I’m not saying it right.

We would sit around, nothing better to do. And then Justin would point out that we could jump off the roof, onto the trampoline, and from there to the cushions and mattresses from the caravan. Mostly, he was right.

This is why I’m not in sales.

OK, last try. Dad would bring home a video camera. It was a massive thing, with a shoulder strap to hold the player, attached by a cord to the camera itself. We would spend hours creating film. We figured out how to do stop motion and would drive chairs around the backyard. We realized that if the camera was on a tripod (not a Tripod) we could do special effects, turning Elise into Dad and making people disappear. We would do David Attenborough specials through the wilderness of our backyard, and rope in our friends to create advertisements for made up soap and pet food. We let our imaginations run wild and rarely came back to earth.

bored is good

bored is good

I’m not even sure that teenagers today would get Calvin and Hobbes. “Is he playing some sort of a computer game?” “Is it something like Inception?”

Of course, there are still the precious few – those children and young adults who can live inside their minds and find the hidden worlds that exist all around the bored and the inquisitive. And imagination exhibits in other ways. The special effects that abound in today’s movies are incredible. And someone had to imagine that. Computer games are pushing the boundaries between interaction and storytelling, to great effect. Only two percent of novels are published, which means that for every novel on the bookshelves, there are … um, more (199?) that have been written, but not published, which is an amazing output of imagination. Imagination isn’t dead.

But:

Kids who spend all of their time playing Clash of Clans. Kids who don’t know the meaning of boredom due to being given iPods at the age of four. Parents who turn on the tv or the computer or the console whenever a child says “I’m bored.”

These people are giving imagination a damn good thrashing. I’m sure our creativity is diminishing as a species. And what does that mean for humanity as a whole?

It’s the dreamers, the bored and the curious who have gotten us to where we are today. If nobody is allowed to be bored, they won’t dream, they won’t have a need to ask “What will happen if I mix these two…” BOOM.

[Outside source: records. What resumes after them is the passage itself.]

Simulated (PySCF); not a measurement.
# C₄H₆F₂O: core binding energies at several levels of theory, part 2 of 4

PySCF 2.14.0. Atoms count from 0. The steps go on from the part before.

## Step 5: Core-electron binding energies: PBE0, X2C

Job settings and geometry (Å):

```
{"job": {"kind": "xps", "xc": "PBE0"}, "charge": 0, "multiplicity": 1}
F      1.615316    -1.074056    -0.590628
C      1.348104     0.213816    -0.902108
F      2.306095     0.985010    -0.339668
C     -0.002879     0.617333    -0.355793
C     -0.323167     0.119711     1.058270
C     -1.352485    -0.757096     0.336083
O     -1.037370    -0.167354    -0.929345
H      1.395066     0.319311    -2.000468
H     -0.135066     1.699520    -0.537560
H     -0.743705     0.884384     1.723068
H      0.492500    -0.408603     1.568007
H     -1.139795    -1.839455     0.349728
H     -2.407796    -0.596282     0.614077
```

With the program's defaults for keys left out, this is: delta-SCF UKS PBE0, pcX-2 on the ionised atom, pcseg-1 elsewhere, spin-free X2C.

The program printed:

And may the gods help us then.

PS. A side not that I couldn’t fit in anywhere else: Film studios need to get past remaking films from other countries and other decades, or adapting nostalgic television into nauseating and forgettable cinema.

PPS. Today was the bored. Next week will be the dreamers. Does that mean I now have to write a curious blog post about skinning cats?

PPS. Finding Damo word count tomorrow. I’m also writing a new one-act play.